Saturday, August 24, 2013

AWS Cloud Error Logging: EC2 instances, S3, DynamoDB, Alerts

In the past I have written generic error handlers that log errors by writing out the error stack trace and messages to a format that is more easy to review later than typical log file, and attach application specific data. The problem I have with standard files is the time it takes to parse through them to find a particular error, and the lack of application specific data that helps quickly replay and troubleshoot the error. There may be additional overhead in more specific logging but it it helps me eliminate the errors more quickly then the number of errors remains small.

Now I'm attempting to pass these errors asynchronously through an AWS SQS queue over to S3 and/or DynamoDB so the error logging doesn't tie up the system, the logs are separated from my EC2 instances in case one dies, logs are consolidated, and I can find a ways to optimize costs by reviewing usage stats and fixing errors that might use extraneous resources quickly. It is definitely scalable and the queue will store the messages for up to 4 days. I am not in a hurry to get the errors to the log store so they can sit in the queue for a while.  I can also hook up alerts using SQS, SES or SNS services from AWS depending on which is most appropriate for the case that my error logging is going berserk due to some system problem and catch it right away to minimize impact.
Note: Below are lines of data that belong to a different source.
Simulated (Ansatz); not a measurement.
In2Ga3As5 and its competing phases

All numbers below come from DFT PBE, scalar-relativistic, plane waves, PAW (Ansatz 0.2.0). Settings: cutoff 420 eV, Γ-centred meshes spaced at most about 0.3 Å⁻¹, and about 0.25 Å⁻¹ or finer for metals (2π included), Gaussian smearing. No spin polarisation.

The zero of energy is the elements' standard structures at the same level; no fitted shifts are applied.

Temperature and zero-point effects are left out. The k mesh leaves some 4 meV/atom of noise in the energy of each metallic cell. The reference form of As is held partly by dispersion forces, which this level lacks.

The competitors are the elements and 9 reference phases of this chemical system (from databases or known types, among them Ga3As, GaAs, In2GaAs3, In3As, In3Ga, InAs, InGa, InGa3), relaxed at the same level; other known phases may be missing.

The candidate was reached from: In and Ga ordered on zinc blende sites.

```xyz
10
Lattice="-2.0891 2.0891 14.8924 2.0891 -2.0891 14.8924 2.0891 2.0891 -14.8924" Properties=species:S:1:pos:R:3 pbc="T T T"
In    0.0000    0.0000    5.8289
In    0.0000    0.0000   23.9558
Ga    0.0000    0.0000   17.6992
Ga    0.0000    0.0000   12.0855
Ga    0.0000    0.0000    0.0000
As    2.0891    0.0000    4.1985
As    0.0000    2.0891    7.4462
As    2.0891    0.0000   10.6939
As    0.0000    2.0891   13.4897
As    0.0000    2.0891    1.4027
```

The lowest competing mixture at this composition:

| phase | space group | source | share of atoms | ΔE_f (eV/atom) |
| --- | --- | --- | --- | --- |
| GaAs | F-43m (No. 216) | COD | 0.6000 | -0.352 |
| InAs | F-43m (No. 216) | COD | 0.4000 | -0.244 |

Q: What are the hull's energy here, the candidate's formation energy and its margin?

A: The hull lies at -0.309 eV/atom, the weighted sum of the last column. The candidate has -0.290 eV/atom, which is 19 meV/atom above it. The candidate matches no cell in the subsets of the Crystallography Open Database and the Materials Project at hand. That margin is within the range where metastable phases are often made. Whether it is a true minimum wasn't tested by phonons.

A Java program will throw different types of errors as explained in the article below, plus every other different type of standard and custom exception a programmer might throw, so code will need to deal with each of those types of errors appropriately. Basically I cast them all to throwables for my purposes, get the error message, stack, root cause error message and stack trace and store it all in a file with the information around that exception that helps me troubleshoot.

http://www.javaworld.com/jw-07-1998/jw-07-exceptions.html

Wondering the implications of storing individual errors vs dumping all the errors to one file and also using DynamoDB vs. S3. In the case of errors you may want to further extend your basic error to have additional information depending on what type of error it is. That means it doesn't fit exactly nicely into a single type of record because different parts of the system may log different information with each error. There are many alternatives but for my first cut I'm going to log the unstructured error information to a file and then explore logging a record in DynamoDB with error message, file name, timestamp, ID later for use with a user interface that can pull up the file from S3 if needed. At this time can probably live without the UI.